China’s Central Bank Tells Foreign Firms Yuan Won’t Keep Falling

LAGOS (Capital Markets in Africa) – Senior People’s Bank of China officials reassured foreign companies that the currency won’t continue to weaken significantly, a day after the yuan fell below 7 per dollar for the first time since 2008.

The central bank held a meeting with a number of foreign exporters in Beijing Tuesday, at which officials also said that companies’ ability to buy and sell dollars would remain normal, according to a statement provided to Bloomberg.

The yuan gained in offshore trading following the news, reaching 7.0428 per dollar, its strongest level this session.

The PBOC didn’t name the officials or the companies that attended the meeting.

On Monday, China let the yuan fall in onshore trading below the level that it has defended for years, in a move that was interpreted as a salvo in the trade war with the U.S. and roiled global markets. Officials are now steering against the idea that the yuan will continue to fall and the charge by the U.S. administration that it’s deliberately manipulating the currency.

A precipitous decline in the yuan would affect China-based foreign firms to the extent that imports used in production would become more expensive. A sharp decline would also raise concerns about capital outflows and tightening of exchange controls. For domestic companies, a falling yuan affects those with foreign debt, significant dollar-denominated costs, and a dependence on local consumers the most.

On Tuesday, the PBOC set its daily reference rate at 6.9683 per dollar, stronger than the 6.9871 level forecast in a Bloomberg survey of 19 traders and analysts.

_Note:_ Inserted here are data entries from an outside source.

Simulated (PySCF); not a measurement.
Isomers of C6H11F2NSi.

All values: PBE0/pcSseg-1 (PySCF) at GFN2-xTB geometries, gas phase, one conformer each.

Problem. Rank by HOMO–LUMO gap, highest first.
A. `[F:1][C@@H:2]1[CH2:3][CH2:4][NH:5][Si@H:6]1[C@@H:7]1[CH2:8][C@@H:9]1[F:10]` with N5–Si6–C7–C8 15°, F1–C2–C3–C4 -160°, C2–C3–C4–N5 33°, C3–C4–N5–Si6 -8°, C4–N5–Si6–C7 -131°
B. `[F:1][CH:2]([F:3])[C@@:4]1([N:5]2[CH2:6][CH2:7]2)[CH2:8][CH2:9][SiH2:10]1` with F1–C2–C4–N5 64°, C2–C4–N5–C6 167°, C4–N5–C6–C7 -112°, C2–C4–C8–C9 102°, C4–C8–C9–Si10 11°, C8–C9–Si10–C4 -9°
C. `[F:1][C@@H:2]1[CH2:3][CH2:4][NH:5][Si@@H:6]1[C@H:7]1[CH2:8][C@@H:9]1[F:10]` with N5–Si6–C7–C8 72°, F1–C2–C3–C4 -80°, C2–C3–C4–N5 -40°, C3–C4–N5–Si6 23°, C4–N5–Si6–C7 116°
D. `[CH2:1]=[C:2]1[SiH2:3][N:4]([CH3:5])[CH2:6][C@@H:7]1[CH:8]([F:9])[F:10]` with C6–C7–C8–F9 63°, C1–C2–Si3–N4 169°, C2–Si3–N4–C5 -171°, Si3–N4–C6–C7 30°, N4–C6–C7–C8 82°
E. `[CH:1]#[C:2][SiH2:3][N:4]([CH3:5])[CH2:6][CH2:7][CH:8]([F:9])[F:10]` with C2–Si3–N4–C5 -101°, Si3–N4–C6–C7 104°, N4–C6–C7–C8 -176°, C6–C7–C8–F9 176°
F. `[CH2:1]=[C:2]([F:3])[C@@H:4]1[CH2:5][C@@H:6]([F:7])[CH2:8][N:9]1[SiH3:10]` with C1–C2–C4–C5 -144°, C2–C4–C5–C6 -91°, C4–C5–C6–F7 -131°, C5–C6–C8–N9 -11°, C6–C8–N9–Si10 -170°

The statement added that the central bank and the State Administration of Foreign Exchange will work to keep exchange management policy consistent and stable, and that two-way fluctuation in the yuan’s exchange rate will be “the norm” in the future.

“I am fully confident that the yuan will remain a strong currency in spite of recent fluctuations amid external uncertainties,” PBOC Governor Yi Gang said in a statement Monday. President Donald Trump called the yuan’s plunge below the symbolic level of 7 per dollar “currency manipulation” in a tweet.